Cape Disappointment Lighthouse left and North Jetty on the right.

From the Lewis & Clark Interpretive Center – former Battery Harvey Allen, Fort Canby.

A decade on, in 1917, the Milwaukee Railroad bought the Tacoma and towed her to the Puget Sound.  The former ship was knocked down to the hull.  As Barge Number 6, she hauled rail cars across the Sound until near the stroke of midnight as a New Year began – 31 December 1949. She was hit by a freighter trying to avoid a log raft on a snowy, foggy night.  The towboat pulling the barge got her crew of three off safely. The barge, however, with its load of cars sunk in Elliot Bay in Seattle in twenty minutes.  Some of the rail cars were later recovered by salvage workers. Several still lie, with the old ferry-barge at the bottom of the bay.

JAMES J. HILL

James J. Hill, the “Empire Builder”.

Hill entered the rail industry picking up the insolvent St. Paul & Pacific Railroad in 1878. He built that line up from a road worth $728,000 in 1880 to over $25,000,000 five years later. Hill was a hand on manager who was not unknown for surveying rail routes on his own. He was helped by extensive land grants given by the Territory of Minnesota to the predecessor of the St. Paul & Pacific, the Minnesota and St. Cloud Railroad in 1857 – almost 2,460,000 acres – NP’s land grants, by comparison, came to over 70 million acres. Hill used the earlier land grants as collateral to attract capital.
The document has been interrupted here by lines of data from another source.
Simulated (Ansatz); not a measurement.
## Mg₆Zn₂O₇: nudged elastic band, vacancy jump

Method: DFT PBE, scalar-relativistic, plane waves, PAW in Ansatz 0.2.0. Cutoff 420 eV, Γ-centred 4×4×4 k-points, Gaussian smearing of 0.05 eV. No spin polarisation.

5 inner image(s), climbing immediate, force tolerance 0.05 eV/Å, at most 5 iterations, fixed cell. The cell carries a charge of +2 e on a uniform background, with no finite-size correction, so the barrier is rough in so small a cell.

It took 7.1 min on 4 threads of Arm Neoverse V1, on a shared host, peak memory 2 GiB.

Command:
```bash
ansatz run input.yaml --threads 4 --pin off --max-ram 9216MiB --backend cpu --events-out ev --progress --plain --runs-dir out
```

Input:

Interestingly, the NP briefly bought the M & St. Cloud in 1870, but like with the OSN, the M & St. Cloud regained independence with the NP bankruptcy of 1873.

In 1889, Hill melded the St. Paul & Pacific – renamed the St. Paul, Minneapolis & Manitoba Railroad – with other lines he owned like the Montana Central, forming the Great Northern Railroad. He also gained title to land grants along the Red River valley, land already taken up by the time the St.P, M&M finished its line to Winnipeg. Instead of upsetting potential customers by uprooting them from their lands in court, Hill relinquished claims in this area. In return, his new GN line gained equal areas of land in any of the States in traversed, from Minnesota to the Puget Sound.

The Great Northern line’s establishment went easier than that of the NP. GN strongly advertised and attracted settlement along its rails. NP had been forced to build rails as fast as it could to gain land needed to solidify shaky finances, rails which necessarily did not support traffic. GN, being mostly landless, waited until lands were settled ensuring traffic on its lines.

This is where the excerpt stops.